(Cross posted and Benzinga.com)
Introduction
This is the third column in my series discussing why the FBI and the Department of Justice (DOJ) have failed to investigate and prosecute successfully the largest and most destructive financial fraud epidemic in history. The series uses the FBI's 2010 Mortgage Fraud report to tease out how the FBI and DOJ suffered such a defeat.
The MBA conned the FBI into a "partnership" with the trade association of the "perps." In my prior column I showed the first product of the partnership -- a poster warning customers not to defraud banks but ignoring banks defrauding customers. This column discusses the more consequential and damaging product of the FBI/MBA partnership. The MBA presented a definition of "mortgage fraud" under which the bank is always the innocent victim and never a perpetrator. Because the FBI and DOJ did not draw on the banking regulators' expertise due to the death of criminal referrals by the agencies the FBI fell for the MBA con.
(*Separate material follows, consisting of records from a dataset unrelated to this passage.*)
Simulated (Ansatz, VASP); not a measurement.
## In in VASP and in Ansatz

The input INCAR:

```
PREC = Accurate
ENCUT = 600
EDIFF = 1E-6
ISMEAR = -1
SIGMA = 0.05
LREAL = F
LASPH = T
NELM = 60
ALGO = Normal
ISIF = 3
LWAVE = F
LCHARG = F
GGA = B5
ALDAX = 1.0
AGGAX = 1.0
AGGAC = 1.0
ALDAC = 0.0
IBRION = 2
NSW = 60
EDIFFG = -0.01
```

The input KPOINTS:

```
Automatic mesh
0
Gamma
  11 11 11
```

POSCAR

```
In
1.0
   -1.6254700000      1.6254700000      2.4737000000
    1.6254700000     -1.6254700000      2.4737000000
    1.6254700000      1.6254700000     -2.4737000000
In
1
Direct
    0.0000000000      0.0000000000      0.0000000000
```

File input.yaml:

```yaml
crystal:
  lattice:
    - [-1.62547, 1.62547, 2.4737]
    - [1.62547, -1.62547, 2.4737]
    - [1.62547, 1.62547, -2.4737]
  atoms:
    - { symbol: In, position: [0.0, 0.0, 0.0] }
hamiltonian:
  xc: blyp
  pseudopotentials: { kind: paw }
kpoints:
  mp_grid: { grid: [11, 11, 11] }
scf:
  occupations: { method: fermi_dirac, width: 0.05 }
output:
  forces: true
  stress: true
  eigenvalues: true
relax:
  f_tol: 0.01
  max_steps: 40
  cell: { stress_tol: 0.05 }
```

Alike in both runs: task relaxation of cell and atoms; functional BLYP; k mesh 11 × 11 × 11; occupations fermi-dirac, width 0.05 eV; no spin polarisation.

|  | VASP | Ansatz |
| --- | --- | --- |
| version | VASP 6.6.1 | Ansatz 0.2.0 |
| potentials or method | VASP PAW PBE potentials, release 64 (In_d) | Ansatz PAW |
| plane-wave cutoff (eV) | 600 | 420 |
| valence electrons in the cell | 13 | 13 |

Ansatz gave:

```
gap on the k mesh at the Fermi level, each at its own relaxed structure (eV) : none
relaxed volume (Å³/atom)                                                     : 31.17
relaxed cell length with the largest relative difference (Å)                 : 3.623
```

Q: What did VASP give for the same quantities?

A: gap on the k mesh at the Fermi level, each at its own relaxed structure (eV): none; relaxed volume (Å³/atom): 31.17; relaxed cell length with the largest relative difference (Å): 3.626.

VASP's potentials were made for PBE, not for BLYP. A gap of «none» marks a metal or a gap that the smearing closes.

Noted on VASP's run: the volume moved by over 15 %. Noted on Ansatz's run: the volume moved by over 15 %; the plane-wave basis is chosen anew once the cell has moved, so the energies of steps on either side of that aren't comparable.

In the S&L debacle, less than 1/70 the magnitude of the control fraud we made over 30,000 criminal referrals to produce over 1,000 felony convictions in cases designated as "major" by the DOJ. In the current crisis OTS made zero criminal referrals. I explained this death of the criminal referral process by the banking regulators in my prior columns. A reader responded:
"Dearth. The word is dearth. As in a shortage or scarcity of something. Not only did you feel the need to use the exact same word multiple times within the first few paragraphs (I stopped reading after that) but you misspelled it EVERY TIME."
These Aren't the Droids We're Looking For: The MBA's Faux Definition of "Mortgage Fraud" Cons the FBI
The second product of the MBA and the FBI's Faustian bargain is a purported definition of "mortgage fraud." The FBI's March 8, 2007 press release announcing its "partnership" with the FBI contained the same fake definition as the FBI's 2010 mortgage fraud report quoted below. Note that the MBA con of the FBI was so successful that the FBI parrots the definition uncritically, year after year, as if it were revealed truth. Unlike Gaul, all mortgage fraud is divided into only two parts -- and the bank and its elite officers are always the victims.
Loan Origination Schemes
Mortgage loan origination fraud is divided into two categories: fraud for property/housing and fraud for profit. Fraud for property/housing entails misrepresentations by the applicant for the purpose of purchasing a property for a primary residence. This scheme usually involves a single loan. Although applicants may embellish income and conceal debt, their intent is to repay the loan. Fraud for profit, however, often involves multiple loans and elaborate schemes perpetrated to gain illicit proceeds from property sales. Gross misrepresentations concerning appraisals and loan documents are common in fraud for profit schemes, and participants are frequently paid for their participation.
Loan origination fraud schemes remain a constant fraud scheme. These schemes involve falsifying a borrower's financial information----such as income, assets, liabilities, employment, rent, and occupancy status----to qualify the buyer, who otherwise would be ineligible, for a mortgage loan. This is done by supplying fictitious bank statements, W-2 forms, and tax return documents to the borrower's favor. Perpetrators may also employ the use of stolen identities. Specific schemes used to falsify information include asset rental, backwards application, and credit enhancement schemes.
It was overwhelmingly lenders and their agents who caused appraisals to be inflated and who put the lies in liar's loans.
The two paragraphs I quoted from the FBI's 2010 mortgage fraud report make it clear that the FBI knows that the actions that the mortgage lenders' controlling officers caused the lenders and their agents (primarily the loan brokers) to commit the twin epidemics of mortgage origination fraud (appraisal and liar's loan frauds). It was these officers who "fired" both "barrels" of the fraudulent mortgage origination "shotgun" and produced millions of "gross misrepresentations concerning appraisals and loan documents"." The MBA's facially preposterous "definition" of "mortgage fraud" implicitly defines out of existence the type of fraud that drove our two recent financial crises (the Enron-era and S&L debacle accounting control frauds). Under the MBA definition the most damaging form of financial fraud ("accounting control fraud") -- one that a Nobel laureate in economics, leading white-collar criminologists, and effective financial regulators have identified as the primary driver of our crises -- has ceased to exist.